Compared to FY 2023, our return on capital employed has increased by another 1.1 percentage points to 11.7% for the year ended 31st December 2024, and this translates to a remarkable growth in returns over the past few years. Now, coming to cash flow and net debt on slide number 15, as discussed in previous quarters, working capital management continues to be a major area of focus, and this is mainly because of higher interest rates in the market. Operating free cash flow increased by 2.4% on an underlying basis after adjusting for one-off impacts. Last year's cash flow includes a collection of QAR 106 million related to World Cup and associated projects, while this year's cash flow reflects an early payment of QAR 42 million to a vendor in exchange for a cash discount, exceeding our cost of debt, as well as deferred payments for exchange.
Coming to net debt, our net debt has reduced year-on-year by 22.6% despite increasing dividend payout, and our net debt-to-EBITDA ratio has improved from 0.23 times to 0.17 times, well below the financing covenants of 2.5 times of EBITDA. Turning to statutory income statement on slide number 16 now. We have already covered the major year-on-year movements. Both consumer and enterprise and other revenues have increased year-on-year. Decrease in financing and borrowing costs reflects the impact of optimized cash flow, declining borrowing rates, and one-off benefits that we talked about earlier. And lastly, EPS for the year stands at 14.2 dirhams, and that's an improvement of 11.2% versus last year. Now, let's look at the five-year strategic view of our key financial performance indicators on slide number 17. Our top-line growth momentum continues despite market slowdown and price erosion we talked about earlier.
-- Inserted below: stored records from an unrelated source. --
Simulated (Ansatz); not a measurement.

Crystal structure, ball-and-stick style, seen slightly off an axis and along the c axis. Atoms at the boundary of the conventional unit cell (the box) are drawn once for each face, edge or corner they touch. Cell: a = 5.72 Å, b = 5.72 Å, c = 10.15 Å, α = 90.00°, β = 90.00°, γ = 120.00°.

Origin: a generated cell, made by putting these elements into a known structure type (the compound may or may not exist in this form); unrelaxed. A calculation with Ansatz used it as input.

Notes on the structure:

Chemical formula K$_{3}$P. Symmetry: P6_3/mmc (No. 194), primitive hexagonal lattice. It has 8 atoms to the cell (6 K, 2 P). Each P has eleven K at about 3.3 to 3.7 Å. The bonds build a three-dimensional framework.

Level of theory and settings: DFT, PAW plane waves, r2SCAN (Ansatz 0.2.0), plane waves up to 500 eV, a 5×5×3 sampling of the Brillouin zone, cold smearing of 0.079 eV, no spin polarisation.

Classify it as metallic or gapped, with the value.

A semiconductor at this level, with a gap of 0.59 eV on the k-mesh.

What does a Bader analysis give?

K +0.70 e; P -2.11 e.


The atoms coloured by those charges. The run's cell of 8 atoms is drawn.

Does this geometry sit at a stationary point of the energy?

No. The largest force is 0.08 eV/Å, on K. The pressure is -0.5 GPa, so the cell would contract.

Over the last five years, our top-line has registered a very impressive figure of 8.8% in service revenue and 9.7% in total revenue. Importantly, while expenses have increased, they have consistently remained lower than the growth in our top-line. This strategic balance has resulted in substantial profitability growth. EBITDA has seen an impressive figure of 14%, and net profit has soared with an extraordinary figure of 34%. These results underscore our strategic focus on sustainable growth, operational efficiency, and prudent financial management. As we continue to navigate challenges and capitalize on opportunities, we remain committed to delivering value to our shareholders.
Now, moving to the next slide and comparing our financial performance for the full year of FY 2024 compared to the guidance that we gave on slide number 18, I'm pleased to report that we are within the guidance range provided at the start of the year for all the key financial performance indicators. Lastly, concerning the guidance for FY 2025, although still too early, we anticipate a sustained top-line growth supported by ARPU recovery in the mobility segment and ongoing expansion in the fixed and managed services segment. On EBITDA, we expect EBITDA margin to remain stable around 42%, and for CapEx intensity, we expect it to remain within the range of 13%-14.5%. Our CapEx investments will focus on the migration from FDD to TDD, deployment of new mobility sites, expansion of fixed network, and IT modernization in the future.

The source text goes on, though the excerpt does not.